Post without Account — your post will be reviewed, and if appropriate, posted under Anonymous. You can also use this link to report any problems registering or logging in.

[RT 128674] error "requested cmap '' not installed" with many CJK fonts

  • 49 Replies
  • 1546 Views
*

Offline Phil

  • Global Moderator
  • Hero Member
  • *****
  • 572
    • View Profile
PDF::API2 version 2.033
Font::TTF version 1.06
Perl version 5.20.2

Sample code:
Code: [Select]
#!/usr/bin/env perl
use PDF::API2;
$pdf = PDF::API2->new();
$pdf->page();

$pdf->ttfont("NotoSansJP-Medium.otf");
# downloaded from here:
# https://github.com/googlei18n/noto-cjk/blob/master/NotoSansJP-Medium.otf

dies with:

Quote
requested cmap '' not installed at /Users/Shared/perlbrew/perls/perl-5.20.2/lib/site_perl/5.20.2/PDF/API2/Resource/CIDFont/TrueType/FontFile.pm line 27.

About a third of the CJK fonts I have don't work with PDF::API2. I used Noto Sans JP in the above example because it's freely available, but it's not the only one, and at least one other PostScript-flavored OTF font that I own does work (DFKyoKaShoStd-W4.otf). Is there a workaround or a fix?

-j

*

Offline Phil

  • Global Moderator
  • Hero Member
  • *****
  • 572
    • View Profile
In FontFile.pm (as well as CJKFont.pm, if that one is called), the ROS (argument to _look_for_cmap()) is 'Adobe:Identity'. This is not one of the four supported CMAPs: Adobe:Japan1, Adobe:Korea1, Adobe:CNS1 (traditional), and Adobe:GB1 (simplified). https://github.com/adobe-type-tools/cmap-resources seems to contain the up-to-date CMAPs, so I'll have to take a look at what's involved in updating PDF::Builder's list of CMAPs from there (open source, just have to keep the copyrights). At the least, add Adobe:Identity, and possibly some others (as well as updates to the existing four). There's a lot of stuff there, so I want to understand what they are before I bloat the size of PDF::Builder with unnecessary CJK-related files. At the least, this is adding some more files to the CMAP directory, and updating the internal lists of available CMAPs in FontFile.pm and CJKFont.pm.

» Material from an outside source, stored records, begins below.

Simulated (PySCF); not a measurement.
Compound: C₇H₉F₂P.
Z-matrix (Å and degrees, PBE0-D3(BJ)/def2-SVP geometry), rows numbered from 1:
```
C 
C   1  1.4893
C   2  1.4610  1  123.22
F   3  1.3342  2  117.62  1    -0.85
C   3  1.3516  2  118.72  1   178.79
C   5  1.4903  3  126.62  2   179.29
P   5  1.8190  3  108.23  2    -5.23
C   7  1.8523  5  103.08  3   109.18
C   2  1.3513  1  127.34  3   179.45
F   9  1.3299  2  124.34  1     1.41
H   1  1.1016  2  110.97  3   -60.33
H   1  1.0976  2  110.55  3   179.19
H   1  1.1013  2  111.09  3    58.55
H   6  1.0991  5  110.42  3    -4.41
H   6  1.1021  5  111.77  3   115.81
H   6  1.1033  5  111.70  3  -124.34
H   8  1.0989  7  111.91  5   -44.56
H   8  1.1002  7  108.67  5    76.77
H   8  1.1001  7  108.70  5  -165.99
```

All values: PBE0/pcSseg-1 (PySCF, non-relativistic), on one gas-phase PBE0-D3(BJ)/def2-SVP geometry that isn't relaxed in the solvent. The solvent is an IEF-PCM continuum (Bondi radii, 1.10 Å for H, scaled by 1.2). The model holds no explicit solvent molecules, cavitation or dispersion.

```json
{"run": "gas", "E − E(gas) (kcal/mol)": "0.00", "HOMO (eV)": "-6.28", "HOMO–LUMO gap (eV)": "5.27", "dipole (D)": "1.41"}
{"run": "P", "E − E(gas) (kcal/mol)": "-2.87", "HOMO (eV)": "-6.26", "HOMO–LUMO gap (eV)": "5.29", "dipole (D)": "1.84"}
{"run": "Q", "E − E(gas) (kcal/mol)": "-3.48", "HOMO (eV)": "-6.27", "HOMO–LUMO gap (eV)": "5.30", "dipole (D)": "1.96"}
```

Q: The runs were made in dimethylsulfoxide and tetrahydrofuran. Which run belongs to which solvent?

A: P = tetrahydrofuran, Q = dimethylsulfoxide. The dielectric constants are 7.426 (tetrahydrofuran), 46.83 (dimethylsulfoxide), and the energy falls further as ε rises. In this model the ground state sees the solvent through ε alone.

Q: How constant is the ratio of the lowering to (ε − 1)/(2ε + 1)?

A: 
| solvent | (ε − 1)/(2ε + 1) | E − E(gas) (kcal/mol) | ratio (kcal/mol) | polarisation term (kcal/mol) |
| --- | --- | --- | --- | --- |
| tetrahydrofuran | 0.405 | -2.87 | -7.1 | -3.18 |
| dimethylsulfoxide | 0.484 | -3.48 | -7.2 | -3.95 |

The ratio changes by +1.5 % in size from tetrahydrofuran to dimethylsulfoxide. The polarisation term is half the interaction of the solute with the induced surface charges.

We may want to consider auto-generating the list of available CMAPs from reading the CMap directory (on the fly), so that users can add whatever CMAPs they want to that directory, rather than shipping PDF::Builder with everything under the sun.
 

*

Offline Phil

  • Global Moderator
  • Hero Member
  • *****
  • 572
    • View Profile
There are some Perl tools for dealing with the CMap files at https://github.com/adobe-type-tools/perl-scripts, however, the output still doesn't look anything like the "cmap" files shipped with PDF::Builder. The PDF::Builder files contain Perl code mappings of Unicode-to-glyphID and vice-versa, while the Adobe files seem to be just CID ranges, and are in some sort of PostScript format (even after "conversion" with cmap-tool.pl). I just don't see anything listed among the tools that claims to turn the file into a PDF::Builder-compatible cmap file. So, I'm just going to have to declare myself stuck on this one until someone familiar with CMaps comes along and can explain what such a file is supposed to be. There doesn't seem to be the information needed for the CMap file (Unicode to/from GlyphID) in the Adobe files. Perhaps it can be gotten from a font in some manner?

*

Offline Phil

  • Global Moderator
  • Hero Member
  • *****
  • 572
    • View Profile
Date: | Sun, 3 Mar 2019 14:23:23 +0100
From: | "Alfred Reibenschuh" <alfredreibenschuh [...] gmx.net>

replace the section

#/lib/PDF/API2/Resource/CIDFont/TrueType/FontFile.pm in sub new
#-------------------------------------------
Code: [Select]
if(defined $data->{cff}->{ROS}) {
    my %cffcmap=(   'Adobe:Japan1'=>'japanese',
                    'Adobe:Korea1'=>'korean',
                    'Adobe:CNS1'=>'traditional',
                    'Adobe:GB1'=>'simplified',
                    'Adobe:Identity'=>'identity', # NEW CMAP
    );     
    my $ccmap=_look_for_cmap($cffcmap{"$data->{cff}->{ROS}->[0]:$data->{cff}->{ROS}->[1]"});       
    $data->{u2g}=$ccmap->{u2g};
    $data->{g2u}=$ccmap->{g2u};
} else

#-------------------------------------------

and create a new cmap file:

#/lib/PDF/API2/Resource/CIDFont/CMap/identity.cmap
#-------------------------------------------
Code: [Select]
$cmap->{identity}={
    'ccs' => [
         'Adobe',      # registry
         'Identity',    # ordering
         0,               # supplement
     ],
     'cmap' => { # perl unicode maps to adobe cmap (TBD)
         'ident'         =>  [
              'ident',
              'Identity'
         ],
     },
     'g2u' => [
         0x0000 .. 0xffff
     ],
     'u2g' => {
         map { $_ => $_ } (0x0000 .. 0xffff)
     }
 };

#-------------------------------------------

it could be that the g2u/u2g data does not work and you have to include the raw array and map instead.

Alfred Reibenschuh

*

Offline Phil

  • Global Moderator
  • Hero Member
  • *****
  • 572
    • View Profile
Sun Mar 03 11:29:42 2019 PMPERRY@cpan.org - Correspondence added

Hi Alfred,

Good to see you're still active in this area!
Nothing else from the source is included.